French Leather Industry Association Alliance France Cuir has released new trade data of its industry’s performance for January to September 2025 period and the numbers reveal a mixed performance with both gains and declines.
Let’s start with raw hide and skin exports. This segment brought in €150.1 million in exports which is a 2% drop from €152.5 million in the same period last year.
Imports also fell in this category. France imported €108 million worth of raw hides and skins in the first nine months of 2025.
Breaking this category down further raw bovine hides which make up the largest share of the trade brought in €91.4 million in export value compared to €91.7 million last year.
Raw calfskin exports continued to fall. They dropped 17% to €27.8 million compared to €33.3 million last year.
Raw sheepskins moved in the opposite direction with stronger demand pushing export value up 21% to €11.4 million compared to €9.4 million in 2024.
Raw exotic skins like reptile saw a small rise of 1% reaching €17.6 million compared to last year.
Moving to leather exports which include both semi finished and finished leather this segment as a whole slipped 1%.
The total export value stood at €160.1 million which is slightly lower than €162.4 million recorded in the first nine months of 2024.
The €160.1 million in exports also includes semi finished leather which fell sharply by 26% to €15.6 million down from €21.2 million last year.
Finished leather however showed some strength. It rose 2% reaching €144.5 million compared to €141.2 million in 2024.
If you dive deeper into finished leather exports, bovine leather export was €62.4 million which is a 4% increase from €59.9 million.
Calf leather exports jumped 31% to €36.1 million compared to €27.6 million.

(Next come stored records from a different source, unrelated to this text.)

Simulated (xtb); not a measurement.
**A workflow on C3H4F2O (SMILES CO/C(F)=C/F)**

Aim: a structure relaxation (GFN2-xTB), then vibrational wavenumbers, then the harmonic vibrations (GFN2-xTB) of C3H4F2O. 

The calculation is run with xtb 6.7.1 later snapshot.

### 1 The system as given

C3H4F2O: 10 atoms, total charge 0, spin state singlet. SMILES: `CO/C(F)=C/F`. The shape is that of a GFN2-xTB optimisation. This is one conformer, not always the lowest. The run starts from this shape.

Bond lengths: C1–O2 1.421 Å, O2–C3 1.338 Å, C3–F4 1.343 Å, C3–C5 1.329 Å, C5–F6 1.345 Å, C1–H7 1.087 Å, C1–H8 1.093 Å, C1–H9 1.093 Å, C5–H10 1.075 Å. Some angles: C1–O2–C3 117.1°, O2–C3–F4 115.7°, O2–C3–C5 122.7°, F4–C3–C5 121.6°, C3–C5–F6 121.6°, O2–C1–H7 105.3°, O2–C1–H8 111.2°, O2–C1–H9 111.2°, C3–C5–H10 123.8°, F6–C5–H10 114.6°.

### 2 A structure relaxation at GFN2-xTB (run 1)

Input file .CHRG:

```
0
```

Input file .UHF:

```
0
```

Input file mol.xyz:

Sheep leather exports dropped 10% to €32.3 million from €35.9 million in the same period last year and exotic leather fell 20% to €9.4 million compared to €11.8 million last year.
The French leather trade is moving in a mixed pattern with strong gains in some segments and steady declines in others. The numbers show a sector adapting to shifting global demand with both pressure points and bright spots ahead.